On Opening Day 2014, Buck Showalter Praises New Faces, New ChallengesPosted on March 31, 2014 by Paul Folkemer
As Baltimore celebrated the beginning of a new baseball season March 31, Orioles manager Buck Showalter spoke about the new opportunities in store for the 2014 season.
For Showalter, Opening Day is a celebration for the fans, and Orioles players take pride in that.
"Even guys that have been in the big leagues awhile, you still see that little boy in them today," Showalter said. "I wish we could bottle it. I just want everybody that has taken the time to come out here today, fan-wise, you don't want to disappoint them. The beer will be cold, and the hot dogs will be hot, and [hopefully] it's what they hoped it would be."

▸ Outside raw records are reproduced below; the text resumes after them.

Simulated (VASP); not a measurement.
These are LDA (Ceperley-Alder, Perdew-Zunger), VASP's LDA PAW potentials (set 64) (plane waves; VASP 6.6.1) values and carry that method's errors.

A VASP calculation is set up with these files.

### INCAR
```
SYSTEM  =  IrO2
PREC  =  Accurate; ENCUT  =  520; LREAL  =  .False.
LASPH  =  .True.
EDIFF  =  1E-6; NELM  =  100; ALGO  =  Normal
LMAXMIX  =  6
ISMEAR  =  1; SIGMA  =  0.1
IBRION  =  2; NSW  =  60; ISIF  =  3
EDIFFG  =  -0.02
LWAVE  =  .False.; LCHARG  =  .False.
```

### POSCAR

Showalter especially relished the chance to witness the proceedings from players getting their first chance to run down the orange carpet during the pregame introductions at Camden Yards, such as rookie Jonathan Schoop and third baseman Ryan Flaherty, both of whom are making their first Opening Day starts.
"I'm going to have a good seat," Showalter said. "I'd like to live it through [the players]. I'll be sneaking a peek at Jonathan and Ryan. That's why we like them. They don't ever assume this or take it for granted. It's an honor, and they get it. … [I think about] Jonathan Schoop's journey from Curacao to get here. He's going to be out there. … Ryan's dad from southern Maine can see his son in the Opening Day lineup. You think about all those things. There's a right kind of nervousness."
Showalter acknowledged that the pomp and circumstance of Opening Day still excited him.
"You're glad to be a part of it," Showalter said. "Every once in a while, when somebody starts talking about, 'How much longer are you going to do it?' And then you have a day like today, and in the back of your mind you go, 'Gee, as long as someone will have me.' "
Mother Nature cooperated, too. After months of brutal weather in Baltimore -- including snow the day before Opening Day -- the Opening Day forecast called for a high of 62 degrees and no chance of rain.
"The weather's going to be good," Showalter said. "You couldn't paint a better scenario as far as it's actually going to be above 60 and the sun's going to be out. There was actually snow on the ground when I got home last night. That'll melt."
There be will one significant difference to MLB in 2014: the introduction of instant replay. Showalter said he looked forward to the chance to see it in action, though he cautioned that it could lead to unexpected speed bumps.
"The only thing is the unknown, a little bit," Showalter said. "That's the only anxiety I think guys have right now. And the umpires do, too. There's just unknown. There's going to be some things that happen today, on Opening Day, that we're kind of going to go: 'Hmm. Didn't see that coming.' But I can't think of anything else we could possibly do to prepare for it.
"I know it was raining and cold last night, and we were down there dry-running it, seven, eight, nine, 10 times, making sure the rings of the phone are different between the bullpen and that room -- whether or not you're even going to need the phone. I'll tell you 20 other things we went over down there. Meeting with MASN about replays and stuff, but I think we kind of know how it's been in the past. Then, when you get through with three games at home, then I think it's going to become a different dynamic on the road. I guarantee it. You're not going to be able to take a step down and know what you got. You're going to have to have communication."
Still, Showalter said the new replay system would be a welcome addition.
"Every good thing starts somewhere," Showalter said. "Can you imagine not having a wild card? I could go through three or four things that have happened the last 10 years. I think as we get into it, three or four years from now, we'll wonder how we ever did it without it. … And now, for sure, our fans can get everything at the park that you get at home, and then some. That's important to us, that our fans that choose to come out here and be here can see everything here that they'll see at home."